1991 Ford E150 Battery Goes Dead Overnight

This 1991 Ford E150 van came in with the complaint that the battery will go dead overnight unless the customer disconnects the battery or leaves a battery charger hooked to the battery.

The first thing I had to do was to check for a battery drain. There are several ways to do this and I will show a couple. Start by loosening the battery negative cable, try not to break the circuit until you have your test device installed. Slide the cable up the terminal post while maintaining contact and connect one lead to the post and the other to the cable before you actually separate the two. The first picture shows the multimeter with one lead hooked to the battery post and the other lead to the battery cable. There is a 3.25 amp draw on the system. The second picture shows using a test light hooked up in the same manner as the multimeter and a strong illumination of the bulb. It is harder to tell if you have a very minor drain using the test light method because the bulb element may just barely glow. Also keep in mind that on later model vehicles with on board computers it may take an hour or more for all of the computer systems to go into sleep mode or time out. This van has only one computer and takes only seconds for it to time out.

With this large of  drain and the type of vehicle that it is the first thing I wanted to check was the voltage regulator. It is the silver or grey colored box with rust on it behind the battery in the picture below. With this particular type of problem another simple test is to check to see if the regulator is warm to the touch on a cold engine with a charged battery. If it is warm,then the regulator is faulty. What happens to these regulators is that a circuit shorts out and sends a signal to the alternator to charge. With the engine not running and the alternator not turning it turns it into a drain condition rather than a charge condition. The alternator will also get very warm from this condition.

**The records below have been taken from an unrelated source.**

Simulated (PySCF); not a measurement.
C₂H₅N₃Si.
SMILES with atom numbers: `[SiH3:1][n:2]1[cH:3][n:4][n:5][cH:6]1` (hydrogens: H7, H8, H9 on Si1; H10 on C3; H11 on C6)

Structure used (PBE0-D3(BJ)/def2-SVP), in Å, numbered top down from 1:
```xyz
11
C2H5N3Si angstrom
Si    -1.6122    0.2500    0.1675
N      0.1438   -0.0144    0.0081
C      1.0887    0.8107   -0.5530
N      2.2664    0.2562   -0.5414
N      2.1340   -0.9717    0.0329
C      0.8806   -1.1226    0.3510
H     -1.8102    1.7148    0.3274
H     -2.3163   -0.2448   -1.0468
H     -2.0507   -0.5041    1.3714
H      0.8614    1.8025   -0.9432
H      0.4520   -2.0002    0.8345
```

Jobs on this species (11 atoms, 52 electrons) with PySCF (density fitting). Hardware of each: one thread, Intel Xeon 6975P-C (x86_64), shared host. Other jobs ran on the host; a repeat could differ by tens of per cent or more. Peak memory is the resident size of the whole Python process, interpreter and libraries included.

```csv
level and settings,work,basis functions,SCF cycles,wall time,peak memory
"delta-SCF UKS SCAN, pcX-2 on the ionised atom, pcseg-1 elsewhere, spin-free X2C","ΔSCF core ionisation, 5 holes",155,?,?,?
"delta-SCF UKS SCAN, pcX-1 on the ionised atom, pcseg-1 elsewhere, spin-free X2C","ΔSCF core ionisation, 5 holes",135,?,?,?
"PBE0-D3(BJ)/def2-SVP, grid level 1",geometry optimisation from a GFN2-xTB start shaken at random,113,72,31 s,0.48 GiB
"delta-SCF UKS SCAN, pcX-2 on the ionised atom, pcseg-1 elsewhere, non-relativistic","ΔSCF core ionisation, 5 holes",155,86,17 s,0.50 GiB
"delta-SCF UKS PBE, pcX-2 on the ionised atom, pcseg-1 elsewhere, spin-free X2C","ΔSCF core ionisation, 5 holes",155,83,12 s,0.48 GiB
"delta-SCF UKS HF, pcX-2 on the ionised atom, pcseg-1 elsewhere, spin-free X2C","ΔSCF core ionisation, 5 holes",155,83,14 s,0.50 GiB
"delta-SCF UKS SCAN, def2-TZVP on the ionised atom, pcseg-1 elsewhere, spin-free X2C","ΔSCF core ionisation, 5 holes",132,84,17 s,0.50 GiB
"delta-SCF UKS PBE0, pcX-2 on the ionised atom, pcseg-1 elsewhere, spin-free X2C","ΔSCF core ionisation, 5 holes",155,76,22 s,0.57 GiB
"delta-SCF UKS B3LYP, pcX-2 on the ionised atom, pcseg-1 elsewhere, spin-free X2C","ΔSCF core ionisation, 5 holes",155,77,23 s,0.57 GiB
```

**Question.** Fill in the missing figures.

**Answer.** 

I disconnected the voltage regulator and the drain is now gone. The .01 amp drain is at an acceptable drain level and is most likely being caused by the memory circuit in the vehicle radio.

You can also see the element in the test light bulb is fully out.

I installed a new regulator and checked the charging system. More problems, although the voltage and amperage readings are within specifications the diode/stator light is on to the left of the gauges. This indicates that there is some ac voltage being sent out of the alternator rather than all dc voltage. The condition is usually caused by a shorted diode or stator assembly.

I like having this feature in my test equipment but if it is not available again a multimeter can be used to test for ac voltage.  Simply set the meter to read ac voltage and connect it to the positive and negative cables.  A reading of .154 VAC is too much. Anything over .05 VAC is too much. Time to change the alternator.

In case you were wondering, the customer’s problems started with a faulty regulator which was draining the battery. The customer would just barely be able to start the engine or would have to jump start the engine and then would just let the engine run to recharge the battery. This is a very big mistake. An alternator is design to keep a fully charged battery fully charged. It is not designed to recharge a discharged or dead battery. The alternator will be damaged under these conditions and it can take as little as 5-10 minutes. When a battery is discharged or dead it must be recharged with a battery charger and not the alternator.